A 2.5 kg falcon soaring at a height of 500 meters has a certain potential energy. Now suppose the
falcon were carrying a 1.0 kg snake. What would the new height be if the total potential energy
were to remain the same?
PE=mgh
2.5g*500=(2.5+1.0)g*h
solve for h.
To determine the new height at which the falcon and snake combination would have the same potential energy as the falcon alone, we need to use the concept of conservation of energy.
The potential energy of an object at a certain height is given by the equation P.E. = mgh, where m is the mass, g is the acceleration due to gravity, and h is the height.
In the given scenario, the falcon's potential energy is calculated as P.E. = (2.5 kg)(9.8 m/s^2)(500 m).
To keep the total potential energy the same, we need to equate the original falcon's potential energy with the combined potential energy of the falcon and snake.

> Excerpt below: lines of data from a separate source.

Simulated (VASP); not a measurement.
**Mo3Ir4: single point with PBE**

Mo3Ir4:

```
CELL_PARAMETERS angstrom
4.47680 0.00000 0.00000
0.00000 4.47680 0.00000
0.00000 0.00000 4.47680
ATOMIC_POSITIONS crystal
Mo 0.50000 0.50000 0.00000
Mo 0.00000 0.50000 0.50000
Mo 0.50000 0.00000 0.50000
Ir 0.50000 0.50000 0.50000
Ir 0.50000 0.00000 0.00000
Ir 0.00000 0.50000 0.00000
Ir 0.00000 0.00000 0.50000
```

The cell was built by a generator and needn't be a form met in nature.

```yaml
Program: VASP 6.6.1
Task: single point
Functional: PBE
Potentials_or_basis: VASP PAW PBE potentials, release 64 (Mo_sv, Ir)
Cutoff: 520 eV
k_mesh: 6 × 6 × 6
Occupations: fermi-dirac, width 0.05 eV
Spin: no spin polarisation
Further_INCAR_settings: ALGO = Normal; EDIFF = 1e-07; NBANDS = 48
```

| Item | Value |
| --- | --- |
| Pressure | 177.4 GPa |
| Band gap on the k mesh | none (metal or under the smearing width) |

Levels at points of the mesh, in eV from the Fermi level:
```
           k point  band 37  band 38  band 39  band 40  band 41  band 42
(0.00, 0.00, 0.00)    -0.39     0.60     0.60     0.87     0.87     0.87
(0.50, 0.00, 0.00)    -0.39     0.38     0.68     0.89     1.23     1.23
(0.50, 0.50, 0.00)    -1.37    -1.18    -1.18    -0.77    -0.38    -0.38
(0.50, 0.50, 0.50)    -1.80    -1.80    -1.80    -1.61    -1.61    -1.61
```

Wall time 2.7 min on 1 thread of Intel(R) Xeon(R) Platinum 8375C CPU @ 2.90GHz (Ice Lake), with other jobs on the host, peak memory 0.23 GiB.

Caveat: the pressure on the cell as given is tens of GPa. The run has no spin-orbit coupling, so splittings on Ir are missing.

So, (2.5 kg)(9.8 m/s^2)(500 m) = (2.5 kg + 1.0 kg)(9.8 m/s^2)(h).
Now, we can solve for h, the new height:
(2.5 * 9.8 * 500) = (3.5 * 9.8 * h)
12250 = 34.3h
h = 12250 / 34.3
h ≈ 357 meters
Therefore, the new height at which the falcon and snake combination would have the same potential energy as the falcon alone is approximately 357 meters.